Saturday, July 11, 2015

Midnight's Furies: The Deadly Legacy of India's Partition (Nisid Hajari)


Midnight's Furies: The Deadly Legacy of India's Partition by Nisid Hajari recounts the division of India and Pakistan in 1947 as Britain ended its centuries-long control over Indian affairs. "The Partition" as it is known was driven by many factors, which Hajari recounts in chronological detail.

This historical account details the seeds of Partition on a number of fronts: first, the history of the relationship between Muslims and Hindus in Indian history and how, despite occasional religious-oriented violence, the two communities had co-existed and co-contributed to a developing regional power prior to the nationalism movement that developed within India in the early 20th century. Between religion, culture, and ego among leaders in both the Muslim-led League and the Hindu-dominated Congress, Hajari accounts how people of both faiths, plus the Sikhs of Northern India, rioted against the other and how the British Empire, financially decimated by World War II, was looking for a quick exit and not a lasting peaceable solution. The result was the Partition of India and Pakistan, hastily done along roughly religious lines, which led to further conflict in parts of Kashmir and in cities near both borders as Hindus in a Muslim-dominated Pakistan and Muslims in Hindu-dominated India were targeted and killed by the other side.  The result of Partition was the largest mass-migration of people in world history, with millions of Muslims and Hindus moving into safer territory in order to flee the prospect of religious violence.
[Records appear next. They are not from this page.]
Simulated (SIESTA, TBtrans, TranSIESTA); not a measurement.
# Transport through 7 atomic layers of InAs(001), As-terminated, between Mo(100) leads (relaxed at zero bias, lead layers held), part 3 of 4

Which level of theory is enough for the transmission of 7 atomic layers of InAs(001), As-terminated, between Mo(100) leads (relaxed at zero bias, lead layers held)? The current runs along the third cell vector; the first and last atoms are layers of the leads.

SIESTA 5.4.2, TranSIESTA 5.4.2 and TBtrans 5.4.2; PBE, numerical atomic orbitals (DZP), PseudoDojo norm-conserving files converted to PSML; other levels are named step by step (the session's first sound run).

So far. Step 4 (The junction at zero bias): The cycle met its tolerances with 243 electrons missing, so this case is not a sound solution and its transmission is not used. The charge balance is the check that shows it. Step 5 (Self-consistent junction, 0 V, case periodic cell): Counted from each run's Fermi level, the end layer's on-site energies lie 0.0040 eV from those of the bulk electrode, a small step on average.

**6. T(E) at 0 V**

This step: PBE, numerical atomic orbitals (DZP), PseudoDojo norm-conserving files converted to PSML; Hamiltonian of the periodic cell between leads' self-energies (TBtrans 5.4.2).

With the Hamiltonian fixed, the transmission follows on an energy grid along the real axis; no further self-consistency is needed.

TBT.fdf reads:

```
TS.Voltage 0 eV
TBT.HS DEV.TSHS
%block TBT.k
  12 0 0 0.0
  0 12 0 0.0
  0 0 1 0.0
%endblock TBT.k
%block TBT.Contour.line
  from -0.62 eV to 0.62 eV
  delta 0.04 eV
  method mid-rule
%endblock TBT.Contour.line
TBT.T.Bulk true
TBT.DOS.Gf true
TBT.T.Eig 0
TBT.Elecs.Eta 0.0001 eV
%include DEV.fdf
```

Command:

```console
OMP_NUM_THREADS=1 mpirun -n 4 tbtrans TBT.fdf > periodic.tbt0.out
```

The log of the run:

Hajari takes the 1947 Partition and broadbrushes 70 years of following history, pointing out how Pakistan's history has been full of military rule combined with interference in Afghanistan for the better part of the past forty plus years. The India-Pakistan conflict has occasionally flared up since 1947, with three separate conflicts through their histories as countries. The author focuses on how tensions between the two nations remain strong despite occasional, gradual, attempts to resolve the two side's differences in recent years over disputed Kashmir. More attention could have been given to recent events and a future outlook to where things could head in this region; however, Hajari does a brilliant job of telling how the seeds of division in South Asia were originally sewn. Midnight's Furies is a fast, well-sourced read.